Where the moss did not grow, a small pillow would be placed under my head. Think shirts covered by torso so to keep out the dam cold of the great stone. These slim trees are purple lilacs, behind me and to my left there remains a very large group of them even now. Half of them purple but the ones near the stone are white. The mass of lilacs is kidney shaped and fills that part of our lawn.

On my right as I laid on the foundation stone there still remains two very ancient Yellow Transparent trees. These trees are being care for by my son Stephen who was an apple farmer. I recall that they were one hundred years old when I was a kid, well, its seventy-one years later! They still bear fruit in abundance.

Further past these and to the if facing the apple trees, to the left facing of them an old macintosh stood by itself, past that cultivated black berries and the old pine I also sat in to read or to just be by myself, always within distance of the house! I watched its windows, like black eyes the windows stared back at me. Connecting the apple trees together there was my mother’s clotheslines.

One clothesline came from the porch to the Golden Transparent apple tree on the left tree. Under this, near the porch there was yet one more large foundation stone, and this was my brother “Skippy (Charles) and my boat, or our go-to place to simply sit. A Bartlett Pear tree stood a few feet away from this. It would bear a few pears but needed another tree to bear more.

I had found pathways into the middle of those lilacs and when my father was not home, I would go in and sit there too, play with dolls, hidden I observed the cars go by or the things my mother or Uncle George did coming and going from the big old two-family house. The clapboards of the house were stained by age into deep grey, tans, and browns.

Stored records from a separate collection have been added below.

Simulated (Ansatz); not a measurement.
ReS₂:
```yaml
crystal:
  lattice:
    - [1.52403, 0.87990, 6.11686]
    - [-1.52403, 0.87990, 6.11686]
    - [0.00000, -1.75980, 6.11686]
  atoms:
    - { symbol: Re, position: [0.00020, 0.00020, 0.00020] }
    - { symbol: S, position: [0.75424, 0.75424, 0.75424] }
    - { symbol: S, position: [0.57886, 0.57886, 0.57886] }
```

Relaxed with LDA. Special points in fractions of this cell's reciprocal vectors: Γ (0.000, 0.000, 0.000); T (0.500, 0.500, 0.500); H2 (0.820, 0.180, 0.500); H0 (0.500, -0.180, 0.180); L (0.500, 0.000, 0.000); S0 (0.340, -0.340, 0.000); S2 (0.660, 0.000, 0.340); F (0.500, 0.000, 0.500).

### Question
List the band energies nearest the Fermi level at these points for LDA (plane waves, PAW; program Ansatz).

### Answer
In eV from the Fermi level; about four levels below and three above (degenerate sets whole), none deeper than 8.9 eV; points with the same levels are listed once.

I was never sure what Dad thought I would do in the lilac bushes, but Mom realized the magic and she could keep an eye out for me if I was there from the kitchen. She knew I would be in there or my reading rock for a bit of time. The big pine had rules like do not go too far up! The pine tree was more of a problem as you had to avoid getting stick sap on you. But it had a long low branch that you could sit and make it move up and down.

This was a world where apples when ready were free lunch or you could use them as pretend food for your dolls, right along with lilac leaves, plantation plants, clover blossoms, dirt from the dooryard to make mud patties. Old bowls and silverware helped one to dig and mix things up. The only problem with using apples was the bees who thought you had chopped apples just for them!

When playing house, I had dolls or a cat who did not mind me dressing him up. Looking back I realize how laid back this cat was! He was a long-haired coon cat. I would dress him like my mother and aunts dressed the babies, a baby t-shirt, then a dress, a bonnet and sweater. I had my own baby carriage, and it had a pillow, sheet, and blankets. Perfectly made up, the cat all dressed I would place him in the carriage where he would purr loudly, and sleep most contently! Until, Dad came home. Dad thought the cat must be hot! Mom reasoned he must not mind at all! And she laughed. He purred loudly as she patted his head. Dad gives into this. Shaking his head at the willingness of the cat. The thing was he showed up on cue whenever he saw me outside.

I have thought a times, that what I recalled most about growing up was work! There was a lot of work to living as we did. Carrying wood, water, and the experience of an outhouse out back, no inside plumbing, there for a wash bowl and chamber pots. In high school that change a bathroom happened!

There are things you learn to love about a woodpile, the smell is wonderful! The buck saw and horse stationed in the middle of things. A stump for splitting kindling. This made a seat at times so I could listen to my father, uncle or grandfather talk about his childhood. If not asked you were compelled to stack the firewood. Sometimes we would load up my brothers “red wagon” for the house. There were two stoves, the kitchen stove and the heater stove that had wood boxes to fill.

Bees liked the sawdust, and I cautiously watched them. Noting the kind of bees that came. Was it a wasp instead or one of my father’s honeybees? Their hives were straight out back from the house; three of them in-between golden delicious apple trees. There was always applesauce with all the apple trees!

Sometimes there would be slab wood to cut and make kindling out of. We would make use of narrow board and make a teeter totter out of it using a fat tree stump turned on its side.

Memories become fonder the older you get. It had felt like a lot of work back then, but it had been how my folks had grown up. This gave insight into their lives and my own. I was interment with the flowers and insects that came into that world as I lay on that foundation stone, as I spied deeper into the wood pile and sawdust, I studied the way the wood grain and found faces or objects where the knot holes were. I saw how bark adhered itself to the wood. I noticed dew on the lawn, and when it rained and the lilacs dripped from their glossy leaves. I discover the world under the grass and plants on the lawn. I loved the milk weed with its pink and white bell-shaped flowers. Other favorites were purple bell-shaped flowers and Queens Annes Lace!

What do you remember of your own explorations. Those times when you were innocently exploring what was before you, uninterrupted by anyone else!